I took my 4- and 6-year-old boys to their first baseball game a few weeks ago. That important rite of passage in a child’s life drove tech marketing from my mind — until we met the ticket-taker at AT&T Park in San Francisco.
“It’s their first time, right?” observed the man as my sons waited, anxiously, to get through the turnstiles and into the ballpark. “Yep,” I answered, expecting them to be told to enjoy the game; instead he told me, “Go up to Guest Services behind section 119, and they’ll print out first-day certificates for them.”
Bemused, I did as suggested, and, within ten minutes, my boys were the proud owners of fancy-looking celebratory certificates wrapped in presentation folders with the team photos and logo blazing from the front.
It was then that I began gaining several hours’ worth of fresh insights into how consumer companies actually aren’t selling products; they’re selling an entire consumer experience.
The Giants organization had nailed card #11 in the Digital Life Group’s Product Success Deck: “First use happens only once, so make it memorable.” By helping my sons kick off their baseball experience as honored guests, the Giants were creating a first impression more likely to grow into a lifetime of enjoyment.
But the positive consumer experience didn’t end there. The Giants, you see, aren’t selling baseball any more than Volvo is selling automobiles. Consumer brands are about an experience. In our case with AT&T Park and the San Francisco Giants: a family entertainment experience – and, in Volvo’s case: Safety. (See Card #41: Stand for Something). My boys are too young to sit through nine solid innings of baseball; truth is they couldn’t care less about the game (yet). They were there for the cotton candy and the hot dogs — at first — but they were able to go the distance because the Giants understand their brand (Card #40). The diamond at the center of AT&T Park isn’t the only attraction there, and, in many cases, it’s not even the primary attraction. Instead, there is a kids’ area with a massive slide, an old cable car for kids to climb all over, and a small wiffle ball play area that’s actually a scale model of the larger stadium around it.

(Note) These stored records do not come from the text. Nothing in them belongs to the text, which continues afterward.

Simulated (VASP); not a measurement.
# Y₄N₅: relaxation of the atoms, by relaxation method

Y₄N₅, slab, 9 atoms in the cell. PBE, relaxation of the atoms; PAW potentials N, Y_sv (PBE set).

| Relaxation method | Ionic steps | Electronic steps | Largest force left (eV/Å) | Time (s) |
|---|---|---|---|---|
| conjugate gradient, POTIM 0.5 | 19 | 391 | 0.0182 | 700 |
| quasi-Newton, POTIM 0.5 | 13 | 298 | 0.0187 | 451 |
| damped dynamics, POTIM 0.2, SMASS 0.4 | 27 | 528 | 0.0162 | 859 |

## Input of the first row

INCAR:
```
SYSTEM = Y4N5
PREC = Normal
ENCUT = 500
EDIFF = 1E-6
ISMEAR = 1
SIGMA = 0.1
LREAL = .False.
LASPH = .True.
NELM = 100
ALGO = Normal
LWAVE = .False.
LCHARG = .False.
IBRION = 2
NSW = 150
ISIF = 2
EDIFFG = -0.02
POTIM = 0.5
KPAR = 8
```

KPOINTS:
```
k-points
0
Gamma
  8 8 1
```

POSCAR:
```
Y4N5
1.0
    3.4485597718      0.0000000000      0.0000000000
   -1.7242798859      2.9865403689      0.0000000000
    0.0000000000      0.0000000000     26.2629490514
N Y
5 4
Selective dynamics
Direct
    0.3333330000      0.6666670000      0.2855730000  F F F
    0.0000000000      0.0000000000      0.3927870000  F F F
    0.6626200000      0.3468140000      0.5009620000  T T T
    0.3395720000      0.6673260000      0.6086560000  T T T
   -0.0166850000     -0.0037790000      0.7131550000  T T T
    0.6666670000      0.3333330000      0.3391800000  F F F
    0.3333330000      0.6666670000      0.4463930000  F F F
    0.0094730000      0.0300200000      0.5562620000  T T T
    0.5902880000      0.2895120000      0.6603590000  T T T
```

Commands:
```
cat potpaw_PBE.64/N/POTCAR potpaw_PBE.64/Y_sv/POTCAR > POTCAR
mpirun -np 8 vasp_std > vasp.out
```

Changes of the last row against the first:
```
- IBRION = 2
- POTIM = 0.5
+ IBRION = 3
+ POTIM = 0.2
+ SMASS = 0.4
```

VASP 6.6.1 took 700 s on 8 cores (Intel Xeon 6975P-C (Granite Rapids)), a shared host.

By looking outside the tech industry for best practices (Card #49), I was seeing a brand designed to attract consumers of the future while providing a first-class experience in the moment.
Some consumer tech companies have begun to learn these lessons. Back in the early days of consumer tech, you’d buy a new VCR, get it home, pry it loose from its protective packaging, plug it in, and watch that doleful 12:00 blink unrelentingly beneath your TV. To set the correct time, you faced a daunting multi-language “User’s Guide” describing a multi-step process you couldn’t hope to repeat after the next power outage brought the blinking 12:00 back to haunt you.
Now first-use experiences are being designed in from the start. A new MacBook recognizes when it’s being booted up for the first time. An introductory movie greets you to whet your appetite. Tutorials are readily available as you wade in as first-use tension dissolves into first-use play and discovery. Because usability has been established from the get-go, subsequent uses are anticipated, rather than dreaded.
Which brings us back to Card #24: “Usability matters. Build it in from the beginning.” The ballparks built during baseball’s early history were testaments to spectacle but not particularly user-friendly. Narrow stairs, long walks for food and endless waits for bathrooms were the norm.
But AT&T Park, opened in 2000, was built, from the start, to handle large crowds with spacious ramps from level to level, restrooms and snack bars where you would expect them to be, and areas where parents can both watch the game and their children playing. Yes, it’s about making that day’s ballpark experience more enjoyable, or in other words: it’s about making that day’s product use smoother.
But perhaps even more importantly, it’s about making sure that everyone — parents and kids — will want to come back, and will want to buy the latest-and-greatest from the brands they’ve learned to love—a lesson all consumer tech companies must learn.